When Your Parents Were Nazis….

It’s easy to find books written by Holocaust survivors, people who have, through luck or skill or both, escaped death and, after the war ended, have been able to build remarkable lives, and I have read many of them.

Their stories follow a pattern: we were a normal family and I had a happy childhood, and then all hell broke loose, and I was sure I was going to die, but then the war ended and, because I had no choice, I built a new life.

But there are other Holocaust memoirs, written from different points of view, such as those written by children of Holocaust perpetrators. There are fewer of those, and the patterns are less consistent. For that reason, when I picked up Liesel Appel’s The Neighbor’s Son, I was not sure what I would find. Having read the book over the past few days, while I can tell you her story, I am baffled what to make of it. It is so unusual.

Lisel was born in a small central German town in 1941 to a mother well into her forties and a father in his 50s. Her only brother was 20, and in the German army, and her parents decided on a second child in response to Hitler’s plea to German women to be fruitful and multiply.

Liesel’s father was an active Nazi, who assisted his old friend Erich Koch (Google him) make East Prussia Juden-frei, taking charge of rounding up children. Liesel’s mother strongly supported her husband’s activities. Liesel was of course too young to know any of this.

When she was nine, Liesel met her first Jew. It was outside her house, he was a young man, and he introduced himself and told her that he used to live in the house next door, that his parents were arrested and deported, but he was saved and hidden. He told her he remembered her parents and she invited him in to see her mother.

Chaos ensued. Her mother kicked him out of the house and punished Liesel for daring to bring “the enemy” in their house. This was 1950.
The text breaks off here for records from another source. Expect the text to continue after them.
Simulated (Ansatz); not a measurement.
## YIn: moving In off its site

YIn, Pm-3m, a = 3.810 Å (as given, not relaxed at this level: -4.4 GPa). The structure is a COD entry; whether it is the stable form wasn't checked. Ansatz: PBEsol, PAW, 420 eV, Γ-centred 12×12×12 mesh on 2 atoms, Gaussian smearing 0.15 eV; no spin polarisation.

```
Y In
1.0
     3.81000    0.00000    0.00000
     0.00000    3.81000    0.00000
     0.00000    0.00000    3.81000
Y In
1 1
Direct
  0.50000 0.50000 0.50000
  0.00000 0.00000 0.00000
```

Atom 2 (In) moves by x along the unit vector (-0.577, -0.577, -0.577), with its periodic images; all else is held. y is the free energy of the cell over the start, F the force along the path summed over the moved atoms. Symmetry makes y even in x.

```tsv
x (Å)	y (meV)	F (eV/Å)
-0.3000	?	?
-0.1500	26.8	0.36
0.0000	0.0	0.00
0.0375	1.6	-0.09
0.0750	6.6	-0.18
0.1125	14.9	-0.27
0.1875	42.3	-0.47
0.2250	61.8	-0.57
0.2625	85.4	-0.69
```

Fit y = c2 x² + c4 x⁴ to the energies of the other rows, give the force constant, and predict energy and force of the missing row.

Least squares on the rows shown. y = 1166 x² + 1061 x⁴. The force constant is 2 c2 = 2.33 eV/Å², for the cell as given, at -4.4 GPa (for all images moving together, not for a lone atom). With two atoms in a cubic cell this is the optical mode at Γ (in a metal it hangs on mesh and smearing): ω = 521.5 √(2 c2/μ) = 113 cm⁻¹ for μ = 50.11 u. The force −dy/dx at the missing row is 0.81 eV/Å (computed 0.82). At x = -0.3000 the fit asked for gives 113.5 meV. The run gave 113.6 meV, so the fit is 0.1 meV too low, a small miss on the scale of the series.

Liesel’s father had died the year before (presumably of natural causes, although he was awaiting trial for war crimes, something Liesel did not know), and Liesel’s mother was raising her alone. Until the day Liesel met the Jewish neighbor, she and her mother were very close. Never again.

Liesel became a tough kid. Her mother put her in a boarding school in Duesseldorf. She and her roommate had a lot of fun  breaking the rules and ignoring their classes and were kicked out. Liesel at 15 met a law student who was, I think, 24, and had her first romance, telling him she was 18. She was also seduced by her uncle, who was also her gynecologist. She told her mother that, when she was a little older, she planned to marry a Negro.

And that she did. A talent agent from London, whom she met at a house party, whom she really didn’t like that much. But she wanted to get out of hated Germany, and this was her chance.

She moved to London, there were financial struggles, this was not what she imagined for herself, and she had a son. She became involved with London Black society, and she and her husband became very involved with the Congolese ambassador to Great Britain. They became so involved that when Congo’s president Patrice Lumumba was killed and Moshe Tschombe took over, they became very active in the anti- Tschombe movement, leading to her husband’s arrest in Congo, and Liesel’s very, very public campaign to free him.

At this point, she with her blonde hair, considered herself more Black than German, and an active participant in Black revolutionary movements.

Her story then became more strange. She divorced her husband, became involved, had a daughter with, and married another Black man, the third love of her life. They opened a restaurant in London (her revolutionary days behind her), but decided that they wanted a warmer climate and moved to Palm Beach (yes, the immigration problems were overcome with difficulty), opened another restaurant, went broke, and decided to try California. There, her daughter grew up, and she and her husband, after 20 years of marriage, grew apart.

Suffering from depression, she met the fourth love of her life (this one White), decided to marry him about a month after she met him. Shortly before the wedding, her Prince Charming developed a new personality and beat her up. Apologizing, he said he really wasn’t ready for marriage. This led to spending an evening with alcohol and pills in a suicide attempt, and somehow that led to her now ex-fiance getting her admitted to a psychiatric facility, which her daughter helped getting her released from.

Then what? She wrote, for the first time, an article about her experiences in Germany as the daughter of a prominent Nazi, which was published in a major Los Angeles publication.  This led to a call from a rabbi asking her if she would tell her story to his congregation some Friday night. Nervously, never having been in a synagogue and knowing little about the Jewish religion, she did.

And then? You guessed it. She studied and converted to Judaism, became a regular speaker on German-Jewish reconciliation, met a nice Jewish man who became the next love of her life and, as you would expect, quickly married him.

Now, years later, they live a perfect retired life in Asheville,  North Carolina.

What more can I say?


3 responses to “When Your Parents Were Nazis….”

  1. Wow! What a story! One of my German student’s wife has recently published a book. Still only in German (they are trying to have it translated into English): Der gute Unkel: Mein verdammtes Deutche Erbe by Bettina Göring – yes the famous Göring. I am hoping to read it soon.